#!/usr/bin/env python
# coding: utf-8

# # Boltzmann machines

# In[21]:


import numpy as np
import scipy.linalg as la
from sklearn.datasets import fetch_mldata
import os
import io
import PIL.Image as img
from IPython.display import display, Image
import matplotlib.pyplot as plt
get_ipython().run_line_magic('matplotlib', 'inline')

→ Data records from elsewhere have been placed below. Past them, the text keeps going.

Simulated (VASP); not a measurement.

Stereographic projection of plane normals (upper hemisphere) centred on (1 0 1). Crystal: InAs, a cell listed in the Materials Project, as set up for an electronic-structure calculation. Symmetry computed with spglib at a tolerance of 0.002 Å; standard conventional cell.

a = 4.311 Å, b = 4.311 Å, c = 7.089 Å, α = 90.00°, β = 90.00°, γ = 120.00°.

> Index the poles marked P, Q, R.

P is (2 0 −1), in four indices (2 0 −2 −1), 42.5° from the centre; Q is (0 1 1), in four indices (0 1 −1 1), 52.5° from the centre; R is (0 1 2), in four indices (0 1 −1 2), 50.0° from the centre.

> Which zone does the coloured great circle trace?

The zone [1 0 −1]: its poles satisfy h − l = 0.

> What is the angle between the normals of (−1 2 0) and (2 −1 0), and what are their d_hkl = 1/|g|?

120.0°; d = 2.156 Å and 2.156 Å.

# ## Sampling from a general Boltzmann machine

# Set some constants to define simulation behaviour

# In[18]:


DATA_DIR = os.environ.get('DATA_DIR', None) # directory to cache MNSIT data in,
THRESHOLD = 150 # value to threshold vectors at to get
N_PER_CLASS = 10 # number of data items to use for each of the 10 digit classes
SEED = 1234 # seed for pseudo-random number generator
N_RUN = 30 # how many sample runs to do in parallel
N_SWEEP = 400 # how many Gibbs sweeps to do for each sample run
PAD = 2 # padding to put between adjacent sample images
MOSAIC_STEP = 20 # number of sample steps between adjacent images displayed in mosaic
PARAM_MULT = 5 # scale factor to multiply parameters by


# Get MNIST data using scikit-learn fetcher function. Data is cached locally in DATA_DIR to speed up future access.

# In[ ]:


mnist = fetch_mldata('MNIST original', data_home=DATA_DIR)
n_data, n_dim = mnist.data.shape
print("Data dimensionality: {0}\nNumber of data items: {1}".format(n_data, n_dim))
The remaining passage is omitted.